The chain rule is a fundamental principle in calculus that allows us to find the derivative of a composite function. When dealing with functions embedded within other functions, the chain rule comes in handy. It means you take the derivative of the outer function and multiply it by the derivative of the inner function.

Here’s how it works: Suppose you have a function where one function is inside another, like \( y = f(g(x)) \). The derivative of \( y \) with respect to \( x \) is expressed as \( \frac{dy}{dx} = f'(g(x)) \cdot g'(x) \). This expression helps us to find how much \( y \) changes when \( x \) changes.

In the given exercise, we applied the chain rule to find the derivative of \( y = f\left(\frac{2x+3}{3-2x}\right) \). By first finding the derivative of the inside function \( \frac{2x+3}{3-2x} \) as \( \frac{du}{dx} \), then multiplying it by the derivative of the outside function \( f'(u) \), we effectively used the chain rule to solve the problem.

• The inside function \( u = \frac{2x+3}{3-2x} \) had its derivative calculated using the quotient rule.
• The outer function \( f'(u) = \sin(\log u) \) determined the overall change in \( y \) for a small change in \( u \).
• Overall, \( \frac{dy}{dx} = f'(u) \cdot \frac{du}{dx} \) was the application of the chain rule.

The quotient rule is an essential technique in calculus for finding the derivative of a quotient of two functions. This rule is extremely useful when both the numerator and the denominator are functions of the variable, like the function given in our example: \( u = \frac{2x+3}{3-2x} \).

The quotient rule states: If \( u = \frac{g(x)}{h(x)} \), then the derivative \( \frac{du}{dx} \) is given by:\[ \frac{du}{dx} = \frac{g'(x)h(x) - g(x)h'(x)}{(h(x))^2} \]To apply the quotient rule effectively, just remember:

• Differentiate the top function, the numerator \( g(x) \), to get \( g'(x) \).
• Differentiate the bottom function, the denominator \( h(x) \), to get \( h'(x) \).
• Plug these into the formula, ensuring you subtract \( g(x) \) times \( h'(x) \) from \( g'(x)h(x) \).
• Divide everything by the square of the denominator \( (h(x))^2 \).

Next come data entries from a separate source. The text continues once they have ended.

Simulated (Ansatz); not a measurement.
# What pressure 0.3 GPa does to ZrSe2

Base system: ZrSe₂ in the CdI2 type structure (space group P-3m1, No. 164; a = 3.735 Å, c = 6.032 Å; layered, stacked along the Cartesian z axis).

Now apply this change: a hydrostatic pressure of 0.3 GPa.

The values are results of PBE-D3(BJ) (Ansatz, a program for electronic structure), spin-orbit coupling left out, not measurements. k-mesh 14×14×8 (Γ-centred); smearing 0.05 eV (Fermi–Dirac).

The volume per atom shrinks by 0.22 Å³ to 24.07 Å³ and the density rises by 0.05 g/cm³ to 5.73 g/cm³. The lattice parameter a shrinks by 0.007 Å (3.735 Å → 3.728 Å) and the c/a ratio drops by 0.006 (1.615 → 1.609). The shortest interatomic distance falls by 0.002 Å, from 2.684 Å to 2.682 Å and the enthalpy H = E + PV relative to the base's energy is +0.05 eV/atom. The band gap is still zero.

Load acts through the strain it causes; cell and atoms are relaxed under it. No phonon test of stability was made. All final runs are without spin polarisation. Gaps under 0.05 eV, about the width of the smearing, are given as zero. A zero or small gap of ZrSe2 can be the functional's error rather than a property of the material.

Our exercise used this rule perfectly. We identified \( g(x) = 2x + 3 \) and \( h(x) = 3 - 2x \):

• \( g'(x) = 2 \)
• \( h'(x) = -2 \)

Then, we plugged these into the formula to find \( \frac{du}{dx} = \frac{12}{(3 - 2x)^2} \). This calculated derivative allowed us to apply the chain rule for solving the original problem.

Trigonometric functions such as \( \sin \), \( \cos \), and \( \log \) often feature prominently in calculus, especially in composite functions. Whenever they are involved, understanding their properties and derivatives is crucial to solving calculus problems efficiently.

In this exercise, the function \( y = f\left(\frac{2x+3}{3-2x}\right) \) involved the derivative of a trigonometric and logarithmic composite function, \( f'(x) = \sin(\log x) \). Here's a brief overview:

• The sine function \( \sin(x) \) and its derivative is \( \cos(x) \). Derivatives of trigonometric functions follow specific rules and can require additional techniques like the chain rule.
• The logarithm function \( \log(x) \) is a component of our trigonometric function here. Knowing that the derivative of \( \log(x) \) is \( \frac{1}{x} \) helps in understanding how \( \sin(\log x) \) behaves.
• Combining these functions complicates derivatives but also showcases the power and necessity of rules like the chain and quotient rules to solve such problems.

In our step-by-step solution, we saw that after calculating \( \frac{du}{dx} \) with the quotient rule, the solution required substituting \( u = \frac{2x+3}{3-2x} \) back to get \( \sin(\log(\frac{2x+3}{3-2x})) \) in the derivative formula. This effectively utilized trigonometric and logarithmic properties to get the correct derivative \( \frac{dy}{dx} = \frac{12}{(3-2x)^2} \sin(\log(\frac{2x+3}{3-2x})) \).